Any hints for this question ,
My attempt;
Say $f(x):0$$\rightarrow$$\mathbb{R}$
The by MVT, there exists a $c$$\in$$(0,\infty)$ , such that;
$f'(c)=$$\frac{f(x)-f(0)}{x-0}$
but im not sure about this step..
$\lim_{c \to +\infty}$$f'(c)$=$\lim_{x \to +\infty}$$\frac{f(x)-f(0)}{x-0}$
I am quite sure there is a mistake, any hints would be appreciated.
If $\lim_{x \to +\infty}$$f(x)$ exists and is finite and $\lim_{x \to +\infty}$$f'(x)=b$ then $b=0$.
There is this $e^x$ trick. Consider $$f(x)=\frac{e^x f(x)}{e^x}$$ as $x\to\infty$. Use L'Hopital.
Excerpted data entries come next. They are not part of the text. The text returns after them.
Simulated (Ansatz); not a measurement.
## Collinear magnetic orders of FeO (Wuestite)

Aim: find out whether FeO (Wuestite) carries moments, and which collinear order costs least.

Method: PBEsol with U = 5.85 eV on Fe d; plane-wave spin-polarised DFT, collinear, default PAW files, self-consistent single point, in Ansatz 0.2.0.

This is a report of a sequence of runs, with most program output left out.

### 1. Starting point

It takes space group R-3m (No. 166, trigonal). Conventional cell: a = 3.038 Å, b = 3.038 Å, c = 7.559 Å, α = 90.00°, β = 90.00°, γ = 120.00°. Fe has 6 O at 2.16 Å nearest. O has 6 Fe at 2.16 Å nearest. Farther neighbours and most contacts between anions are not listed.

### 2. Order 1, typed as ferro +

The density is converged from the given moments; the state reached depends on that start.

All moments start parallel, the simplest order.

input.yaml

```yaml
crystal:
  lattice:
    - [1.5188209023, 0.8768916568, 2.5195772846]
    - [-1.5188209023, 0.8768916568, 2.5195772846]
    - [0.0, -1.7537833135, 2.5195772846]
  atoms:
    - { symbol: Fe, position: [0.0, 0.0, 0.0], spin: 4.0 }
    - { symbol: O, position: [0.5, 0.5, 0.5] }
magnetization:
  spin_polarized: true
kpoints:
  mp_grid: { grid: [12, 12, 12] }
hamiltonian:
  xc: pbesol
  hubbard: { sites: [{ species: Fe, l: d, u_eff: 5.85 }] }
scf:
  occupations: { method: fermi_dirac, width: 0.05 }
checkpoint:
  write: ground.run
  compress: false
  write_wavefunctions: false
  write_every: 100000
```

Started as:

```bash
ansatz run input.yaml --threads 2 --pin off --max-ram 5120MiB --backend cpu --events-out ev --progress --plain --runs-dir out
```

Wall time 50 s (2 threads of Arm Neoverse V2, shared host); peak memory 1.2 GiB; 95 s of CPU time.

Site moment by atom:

$$f(x)=f(a)+\int_a^xf'(t)\ dt$$ So $\displaystyle\int_a^\infty f'(x)\ dx$ converges, because $\lim\limits_{x\to\infty}f(x)$ exists. Buf if $\lim\limits_{x\to\infty}f'(x)$ exists, then it must be $0$, else the integral wouldn't converge.
$$\limsup_{h\to 0} \left| \frac{f(x+h) - f(x)} h - b \right| = \limsup_{h\to 0} |f'(x+\theta_{x,h} h) - b| \le \limsup_{h\to 0} \sup_{0<\theta<1}|f'(x+\theta h) - b| =0 $$